Safeway's continuing improvements in buying practices and product mix helped
increase gross profit to 29.63% of sales in the third quarter of 1999 from
29.52% in the third quarter of 1998 on a historical basis and 29.45% on a pro
forma basis. LIFO expense was $2.3 million in both the third quarter of 1999 and
the third quarter of 1998.
Operating and administrative expense declined to 22.63% of sales in the third
quarter of 1999 from 22.76% in 1998 on a historical basis and 23.03% on a pro
forma basis, reflecting increased sales and ongoing efforts to reduce or control
expenses.
Interest expense increased to $73.4 million in the third quarter of 1999 from
$48.8 million for the third quarter of 1998 primarily due to debt incurred to
finance the Dominick's and Carrs acquisitions described below. However the
interest coverage ratio (operating cash flow divided by interest expense)
remains very strong at 8.24 over the last four quarters. Operating cash flow
(defined on page 11) as a percentage of sales reached 9.29% for the last four
quarters compared to 8.36% one year ago.
Equity in earnings of Casa Ley, Safeway's unconsolidated affiliate, was $6.4
million for the quarter compared to $6.3 million in 1998. Casa Ley operates 86
food and general merchandise stores in western Mexico.
For the first 36 weeks of 1999, sales were $18.9 billion compared to sales of
$16.6 billion in 1998. The gross profit margin improved to 29.78% from 29.20% in
1998 on a historical basis and 29.15% on a pro forma basis. Operating and
administrative expense increased to 22.65% of sales in 1999 from 22.62% in 1998
primarily because of increased goodwill amortization from the Dominick's and
Carrs acquisitions. On a pro forma basis, operating and administrative expense
improved from 22.95% in the first 36 weeks of 1998.
ACQUISITION OF CARR-GOTTSTEIN FOODS CO.
In April 1999, Safeway acquired all of the outstanding shares of Carrs for
$12.50 cash per share, or a total of approximately $106 million (the "Carrs
Acquisition"). On the acquisition date, Carrs operated 49 stores. In accordance
with a consent decree entered into with the state of Alaska Safeway has disposed
of six Safeway stores and one Carrs store following the Carrs Acquisition.

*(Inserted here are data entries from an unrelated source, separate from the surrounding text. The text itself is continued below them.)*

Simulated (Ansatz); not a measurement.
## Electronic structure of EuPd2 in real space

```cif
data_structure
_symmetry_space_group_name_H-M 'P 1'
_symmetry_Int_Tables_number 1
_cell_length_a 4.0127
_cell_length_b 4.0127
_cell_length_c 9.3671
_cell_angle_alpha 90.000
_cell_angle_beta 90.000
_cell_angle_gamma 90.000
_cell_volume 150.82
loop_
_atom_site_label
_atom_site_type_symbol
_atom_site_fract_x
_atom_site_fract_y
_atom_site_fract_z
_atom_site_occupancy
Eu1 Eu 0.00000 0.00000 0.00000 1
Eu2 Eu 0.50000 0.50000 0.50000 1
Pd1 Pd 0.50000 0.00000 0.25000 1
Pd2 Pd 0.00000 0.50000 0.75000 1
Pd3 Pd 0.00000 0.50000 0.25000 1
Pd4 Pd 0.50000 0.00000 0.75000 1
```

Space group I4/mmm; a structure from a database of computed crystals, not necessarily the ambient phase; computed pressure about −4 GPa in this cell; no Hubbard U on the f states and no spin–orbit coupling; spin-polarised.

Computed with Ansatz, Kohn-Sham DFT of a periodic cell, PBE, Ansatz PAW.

Safeway funded the Carrs Acquisition, and the subsequent repayment of $238.7
million of Carrs' debt, with the issuance of commercial paper.
10
<PAGE> 11
SAFEWAY INC. AND SUBSIDIARIES
MANAGEMENT'S DISCUSSION AND ANALYSIS OF
FINANCIAL CONDITION AND RESULTS OF OPERATIONS
ACQUISITION OF RANDALL'S FOOD MARKETS, INC. ("RANDALL'S")
On September 11, 1999, Safeway acquired all of the outstanding shares of
Randall's for $1.3 billion consisting of $754 million of cash and 12.7 million
shares of Safeway stock (the "Randall's Acquisition"). Randall's is a 117-store
supermarket chain based in Texas. Safeway's September 11, 1999 balance sheet
reflects the acquisition of Randall's. Safeway's income statement will reflect
Randall's operating results beginning in the fourth quarter of 1999.
The Randall's Acquisition is accounted for as a purchase and resulted in
goodwill of approximately $1.3 billion which will be amortized over 40 years.
Safeway used proceeds from the issuance of subordinated debt (see Note C) to
fund the acquisition.
LIQUIDITY AND FINANCIAL RESOURCES
Cash flow from operations was $1,080.3 million in the first 36 weeks of 1999
compared to cash flow from operations of $920.5 million in the first 36 weeks of
1998. This change is primarily due to improved operations offset by changes in
working capital. Working capital (excluding cash and debt) at September 11, 1999
was a deficit of $454.3 million compared to a deficit of $302.2 million at
September 12, 1998.
Cash flow used for investing activities for the first 36 weeks of the year was
$1,472.9 million in 1999 compared to $472.5 million in 1998. The increase is
primarily due to the acquisition of Randall's and Carrs as well as increased
capital expenditures in 1999.
Cash flow provided by financing activities was $430.2 million in the first 36
weeks of 1999 compared to cash flow used by financing activities of $473.4 in
1998, primarily due to the issuance of the senior notes to help finance the
acquisition of Randall's.
Net cash flow from operations as presented in the Condensed Consolidated
Statements of Cash Flows is an important measure of cash generated by the
Company's operating activities. Operating cash flow, as defined below, is
similar to net cash flow from operations because it excludes certain noncash
items. However, operating cash flow also excludes interest expense and income
taxes. Management believes that operating cash flow is relevant because it
assists investors in evaluating Safeway's ability to service its debt by
providing a commonly used measure of cash available to pay interest, and it
facilitates comparisons of Safeway's results of operations with those of
companies having different capital structures. Other companies may define
operating cash flow differently, and as a result, such measures may not be
comparable to Safeway's operating cash flow. Safeway's computation of operating
cash flow is as follows:
<TABLE>
<CAPTION>
12 Weeks Ended 36 Weeks Ended
------------------------------ -------------------------------
Sept. 11, Sept. 12, Sept. 12, Sept. 12
1999 1998 1999 1998
---------- ---------- ---------- ----------
<S> <C> <C> <C> <C>
Operating cash flow:
Income before income taxes $ 385.2 $ 335.5 $ 1,147.7 $ 955.3
Interest expense 73.4 48.8 221.0 153.2
Depreciation and amortization 155.0 119.8 447.4 354.7
LIFO expense 2.3 2.3 6.9 4.6
Equity in earnings of unconsolidated affiliate (6.4) (6.3) (19.6) (16.7)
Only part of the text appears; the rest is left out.